Some Americans Will Get an Individual-Mandate Delay After All
Anyone who lost their plan and has no new coverage—about 500,000, according to the administration—will receive an exemption from Obamacare's obligation to be insured.

The Obama Administration will not require the millions of Americans who received health-insurance-plan cancellation notices to purchase a new policy next year.
They're granting those consumers an exemption from the Affordable Care Act's individual mandate, a Department of Heath and Human Services spokeswoman confirmed. The mandate requires everyone to have health insurance or face a tax penalty, the greater of $95 or 1 percent of income in 2014.
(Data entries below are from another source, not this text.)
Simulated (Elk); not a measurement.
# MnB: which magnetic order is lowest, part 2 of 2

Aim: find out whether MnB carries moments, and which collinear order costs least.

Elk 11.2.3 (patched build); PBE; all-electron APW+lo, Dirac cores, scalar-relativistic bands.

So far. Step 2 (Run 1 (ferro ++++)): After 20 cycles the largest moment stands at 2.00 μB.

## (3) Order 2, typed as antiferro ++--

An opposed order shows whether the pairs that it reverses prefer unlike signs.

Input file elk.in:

The administration will also allow those consumers to sign up for catastrophic coverage. Those bare-bones plans are available to people who are under 30 or qualify for a "hardship exemption."
HHS Secretary Kathleen Sebelius wrote in a letter to Senator Mark Warner, Democrat of Virginia, that the administration is granting a "hardship exemption" to Americans whose plans were canceled and "might be having difficulty" paying for standard coverage.
The allowance comes after months of political fallout from the president's promise that "if you like your plan, you can keep your plan," which proved untrue this fall after millions of people received notices from insurance companies informing them that their current policies did not meet coverage requirements under the new law and therefore would not be offered next year.
Problems plaguing sign-ups on the federal-exchange website Healthcare.gov added to the pressure. With the deadline to sign up for coverage beginning January 1, just days away, the move could help the law's favorability rating among consumers—and save the skin of congressional Democrats facing challengers in next year's midterm elections.
Earlier this fall, a group of Democratic senators sent the administration a letter asking for clarification on the "hardship exemption."
Warner—alongside Democratic Senators Jeanne Shaheen of New Hampshire, Mary Landrieu of Louisiana, Heidi Heitkamp of North Dakota, and Tim Kaine of Virginia, and independent Angus King of Maine—said that individuals who received plan-cancellation notices and considered their new premiums unaffordable should qualify for the exemption and be able to purchase a catastrophic plan. Landrieu and Shaheen are both facing reelection next year.
The White House estimates the allowance will affect roughly 500,000 people, whom it has determined received cancellation notices but have not yet purchased a new plan. The number was released late Thursday after officials compiled data from states and insurance companies.
But the deal for consumers is yet another burden for insurers, who earlier this week went along with the White House's request to grant leniency to consumers paying premiums in January. Consumers will now be allowed to send payments until January 10 and receive coverage retroactively to January 1.
This change could have a more long-term impact. Catastrophic-coverage plans were priced with a 30-and-under consumer base in mind. And with thousands who were barred from the market due to preexisting conditions expected to purchase the new coverage, allowing people who already had coverage to go without it could upset the balance of the risk pool. The Affordable Care Act exchanges need enough healthy people to balance out the costs of care for the sick or premiums could rise in 2015, creating a "death spiral" and jeopardizing the law's success altogether.